NHTSA/Odometer Fraud (CLOSED)

United States v. Massoud Mortazavi-Koupai, 3: 07-CR-076-R (01) (N.D. Tex.)
File 183-73-13

Most recent update 9/18/08 (See end of document)

Update 2/11/05:

No information available at this time.

Update 8/9/05:

No information available at this time.

Update 11/22/05:

No information available at this time.

Update 7/21/06:

No information available at this time.

4/10/07 Update:

A federal grand jury in Dallas returned an indictment on Wednesday, March 8, 2007, charging Plano, Texas, resident, Massoud Mortazavi-Koupai, a/k/a “Marcus “Mortazavi” and “Marcus Mortazavi-Koupai” with six counts of mail fraud and three counts of making a false statement on transfer of a used motor vehicle (false odometer statement), related to a fraudulent scheme which included concealing structural damage and odometer discrepancies.

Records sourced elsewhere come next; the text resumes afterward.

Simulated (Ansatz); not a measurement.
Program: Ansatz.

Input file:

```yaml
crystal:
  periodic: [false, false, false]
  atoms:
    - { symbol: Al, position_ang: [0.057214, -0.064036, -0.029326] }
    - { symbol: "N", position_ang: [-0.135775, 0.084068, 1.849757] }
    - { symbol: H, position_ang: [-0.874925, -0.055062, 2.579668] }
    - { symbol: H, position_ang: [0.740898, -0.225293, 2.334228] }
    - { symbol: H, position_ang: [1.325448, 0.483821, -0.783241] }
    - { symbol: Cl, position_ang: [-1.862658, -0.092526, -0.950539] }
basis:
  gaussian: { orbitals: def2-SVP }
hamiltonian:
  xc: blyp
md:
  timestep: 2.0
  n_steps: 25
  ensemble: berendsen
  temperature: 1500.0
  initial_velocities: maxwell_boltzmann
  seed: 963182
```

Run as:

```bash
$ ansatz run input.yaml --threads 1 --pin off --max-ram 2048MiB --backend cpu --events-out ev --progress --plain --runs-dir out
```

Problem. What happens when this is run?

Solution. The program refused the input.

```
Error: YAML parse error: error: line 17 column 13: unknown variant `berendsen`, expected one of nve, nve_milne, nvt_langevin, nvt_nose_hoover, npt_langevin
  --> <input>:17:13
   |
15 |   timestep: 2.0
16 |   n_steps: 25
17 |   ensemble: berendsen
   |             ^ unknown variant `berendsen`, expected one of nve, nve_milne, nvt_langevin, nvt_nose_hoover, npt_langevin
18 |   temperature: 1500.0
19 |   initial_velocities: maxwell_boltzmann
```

According to the indictment, Massoud Mortazavi-Koupai was in the business of buying and selling used motor vehicles, doing business under the names of Interfirst Leasing and DFW Remarketing in Richardson, Texas. Mortazavi-Koupai bought vehicles at wholesale automobile auctions that required dealers selling at the auctions to notify the dealers if a motor vehicle had sustained structural damage. In accordance with wholesale auction practice, these structurally damaged vehicles were sold separately from vehicles without serious problems.

In addition, federal law requires that the seller of a vehicle must disclose the mileage on the vehicle to the buyer in writing, and sign the written disclosure. The seller must certify that the odometer reading reflects the actual mileage, or, if the seller knows that the odometer reading differs from the actual mileage, it also must be disclosed.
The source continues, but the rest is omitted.